Enough about cookies, let's get packing. Supposedly we are supposed to depart around Nov. 2 to WAIS, but the way the weather works down here, we could be sticking around MacTown for quite some time.
Early morning meetings about who is who and who does what and what to do and what WAIS is all about. WAIS is all about the Westside of de Ice, boreholes, explosions and siesmic readings by loggers put into the borehole that record data representing deep ice structures. More about that next week.
After that, the WAIS team heads to a warehouse where we pick up our sleeping kits and pee bottles. I was happy to hear that we have 6 outhouses, a poo bag (or bottle) is no bueno.
We're given a cage to store our materials.
Before you issue your kit, you have to unpack it all and make sure it's doable.
Two Arctic sleeping bags, two foam sleeping pads, one thermarest, a fleece blanket, drinking bottle and pee bottle.
All crammed into a large duffle bag. It takes at least three people to zip it up.
Following our sleep kit packing fun we headed to the BFC where we tried on out our tents.
Inside the Berg Field Center are sleds, ice picks, shovels, tents, camp stoves, etc. Anything to do with the deep field ops. are in this building.
This guy on the wall died in the 1960's from a helo crash. It's a harsh continent. RIP.

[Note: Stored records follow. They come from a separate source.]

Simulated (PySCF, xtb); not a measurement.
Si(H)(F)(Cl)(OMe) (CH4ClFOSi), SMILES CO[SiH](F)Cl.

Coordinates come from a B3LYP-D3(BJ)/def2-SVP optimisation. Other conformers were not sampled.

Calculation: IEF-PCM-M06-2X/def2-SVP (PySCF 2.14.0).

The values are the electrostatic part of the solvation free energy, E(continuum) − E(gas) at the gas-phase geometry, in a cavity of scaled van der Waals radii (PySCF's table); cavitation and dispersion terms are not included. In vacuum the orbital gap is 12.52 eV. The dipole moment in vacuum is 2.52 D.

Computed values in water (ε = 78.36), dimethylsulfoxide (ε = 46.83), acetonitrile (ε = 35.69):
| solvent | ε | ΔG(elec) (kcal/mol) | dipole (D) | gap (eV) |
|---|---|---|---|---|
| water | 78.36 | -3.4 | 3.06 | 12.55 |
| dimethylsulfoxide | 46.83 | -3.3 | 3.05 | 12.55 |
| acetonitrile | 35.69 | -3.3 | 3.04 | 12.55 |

Over the last 24 hours I've put together and taken down 5 tents and helped patch 4 of the snowflys.
Here's where we get the glue and patches to patch.
Mine had about 15 giant gashes at the bottom of the fly where someone shoveled a bit too hard. Reminded me of elementary art class, with Beyonce playing in the background...
We patch and glue, then let set overnight.
Back to the warehouse to visit the food store.
We divied up the shopping lists and loaded boxes full of food that must last us the first two weeks. After the first two weeks we will be getting regular LC-130 flights and plenty of resupply opportunities then, but for the first part we will have to operate light as it will take us sometime to get everything in place and built. For instance, to make freeze dried anything we will have to make water, which will mean we will need to shovel snow and turn on a generator. To turn a generator we will need to unload fuel from the plane and make sure the fuel lines are still intact. It will be cool if the generators work too. Furthermore, you need a sheltered kitchen, propane, utensils, maybe thawed ingredients, heat to keep chef hands warm and a bunch of other elements to kickstart a kitchen on flat white ice.
Gonna be some dried herbs till we get the good stuff.
The food store aisles.
This is what happens to mayo when it freezes. Look at how much oil is in mayo, mmm, check your heart.
And this is where I smiled, especially when the food store guardian said I could take as much as I wanted. Quality check? I think so.
This is the bulk of our two-week supply. Reminds me a lot of when I Cheffed for the UAF Geophysical Camp two years ago > http://www.antarcticcowboy.com/2009/06/shopping.html
The goods getting scanned then put into boxes. Then a donkey, aka me, hauls them down the steps to Russ-man where he organizes and packages them.
We write up labels for each box. The labels indicate what's inside, what are the dimensions of the box, how much it weighs, what camp it's going to and what type of plane it will be on.
All that ^ was the dry goods. Next, we go outside to the freezer where we pick up the two-week frozen food supply.
Here's Rose loading the boxes. Our crew is Russell, Rosemary and myself. Tonight at dinner we discussed who would we eat first in case of a worst case scenario. We all agreed that before we would ever come to that decision we would traverse one hundred miles to the BYRD camp and raid their food supply.
Once they got all the goods into boxes a donkey, aka me, hauled the boxes back inside to a tri-wall where the Rus-man organized and repacked them. Seeing a pattern here? Nice to not have the need to go to the gym to get those endorphines.
>>> WAISIDE <<< This is not a gang sign, this is a WAIS sign, homies.